By Matt Citak
The New York Yankees made one of the biggest moves of the offseason when they went out and acquired Giancarlo Stanton from the Miami Marlins. The reigning NL MVP was on his way to the Bronx, where he would be joining the reigning AL MVP runner-up, Aaron Judge, to form what was supposed to be one of the best power-hitting duos the game of baseball has seen in recent memory.
Through the first 44 games of the season, the two have not disappointed, as both players have hit 11 home runs each heading into play on May 21.
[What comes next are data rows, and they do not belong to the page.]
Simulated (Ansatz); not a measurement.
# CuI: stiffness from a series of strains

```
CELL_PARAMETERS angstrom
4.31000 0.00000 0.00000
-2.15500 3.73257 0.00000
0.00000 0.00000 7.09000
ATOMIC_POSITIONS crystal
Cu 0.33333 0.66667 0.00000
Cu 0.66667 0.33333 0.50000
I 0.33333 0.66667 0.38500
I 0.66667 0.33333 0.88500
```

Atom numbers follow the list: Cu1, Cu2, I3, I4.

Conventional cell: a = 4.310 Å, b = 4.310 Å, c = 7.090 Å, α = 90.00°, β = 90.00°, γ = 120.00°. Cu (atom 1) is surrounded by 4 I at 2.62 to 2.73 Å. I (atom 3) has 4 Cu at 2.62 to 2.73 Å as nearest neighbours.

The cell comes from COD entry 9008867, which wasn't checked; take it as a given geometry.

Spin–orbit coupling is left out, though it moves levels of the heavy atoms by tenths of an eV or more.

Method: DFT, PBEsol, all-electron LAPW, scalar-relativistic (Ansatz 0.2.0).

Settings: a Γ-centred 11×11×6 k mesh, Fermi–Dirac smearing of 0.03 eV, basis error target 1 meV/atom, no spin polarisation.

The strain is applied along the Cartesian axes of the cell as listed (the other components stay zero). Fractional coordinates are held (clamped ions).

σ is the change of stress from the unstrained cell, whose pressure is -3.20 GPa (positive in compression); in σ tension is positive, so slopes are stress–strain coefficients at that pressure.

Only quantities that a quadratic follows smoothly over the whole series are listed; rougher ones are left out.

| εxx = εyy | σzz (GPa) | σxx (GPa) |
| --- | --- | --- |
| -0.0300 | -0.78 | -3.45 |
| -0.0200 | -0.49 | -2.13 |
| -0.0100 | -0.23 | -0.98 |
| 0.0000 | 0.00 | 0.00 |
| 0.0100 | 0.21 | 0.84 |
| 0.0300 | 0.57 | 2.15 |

However, with just over a quarter of the season in the books, Stanton and Judge have not even been the best slugging duo in the American League East, let alone in MLB.
That title belongs to the Boston Red Sox’s pair of All-Stars, J.D. Martinez and Mookie Betts, who as of May 21, have been the two best hitters in all of baseball.
While New York decided to acquire it’s big hitter via trade, picking up the remaining 10 years, $285 million on Stanton’s contract, Boston chose to wait out the free agent market for Martinez. After a long and slow winter, the most coveted free agent hitter available during the offseason agreed to a five-year, $110 million deal with the Red Sox.
The season is still very young, but after almost two months, it seems as if the Red Sox made out like bandits compared to their division rivals.
In 175 at-bats this year, Martinez is batting a whopping .343, just .001 behind Philadelphia’s Odubel Herrera for the second-best batting average in all of Major League Baseball. His 15 home runs is tied for the league-lead, while his 42 RBI is second to only Baltimore’s Manny Machado.
The 30-year-old outfielder is also second in the league in slugging percentage and OPS, while his 60 hits are just two behind Nick Markakis’ league-leading 62.
Martinez has been amazing in 2018, and looks to be worth every penny of the $110 million deal he signed in late February. But combined with the performance of his 25-year-old teammate in the Boston outfield, the two have put together a magical start to the season.
For as good as Martinez has been, Betts has been even better.
The two-time All-Star is leading the league in batting average (.365), slugging percentage (.760), OPS (1.198), runs (48), and doubles (19), while his 61 hits and .438 OBP both rank second. Betts also leads all of baseball with a 3.6 WAR, according to FanGraphs.
The Red Sox are not used to seeing such power on display at Fenway Park this early in the season. In fact, Betts and Martinez are the first pair of Red Sox teammates to hit 15 home runs by the end of May in franchise history.
This is quite a drastic change from last season, when Boston had only one hitter (Betts) reach 15 home runs by the All-Star break.
So despite the Bronx duo of Stanton and Judge receiving all of the attention throughout the offseason, it’s been the Boston pair of Martinez and Betts that are well on their way to having one of the greatest teammate-seasons of all time.
Oh yeah, it also cost the Red Sox significantly less, in terms of money AND talent, to form their version of the “Bash Bros.”
It’s important to note that even with the dominant performances from Martinez and Betts, the Red Sox and Yankees will enter play on May 21 tied for the AL East lead. In addition, Boston is averaging 5.38 runs per contest, while the Bronx Bombers come in at 5.84 runs per game.
The Red Sox will need to see more production from the rest of its roster if they want to keep up with the Yankees, as New York sports one of the league’s deepest lineups.
The rivalry between these two clubs is already off to a feisty start this year. The two teams have split the first six games of the season series, 3-3, with almost all of the contests being close and exciting games. Then there was the brawl that occurred in just the second meeting of the season, which resulted in multiple suspensions.
No matter who you are rooting for to win the division, one thing is certain- the race for the AL East crown between the Red Sox and the Yankees is going to be one wild and crazy ride.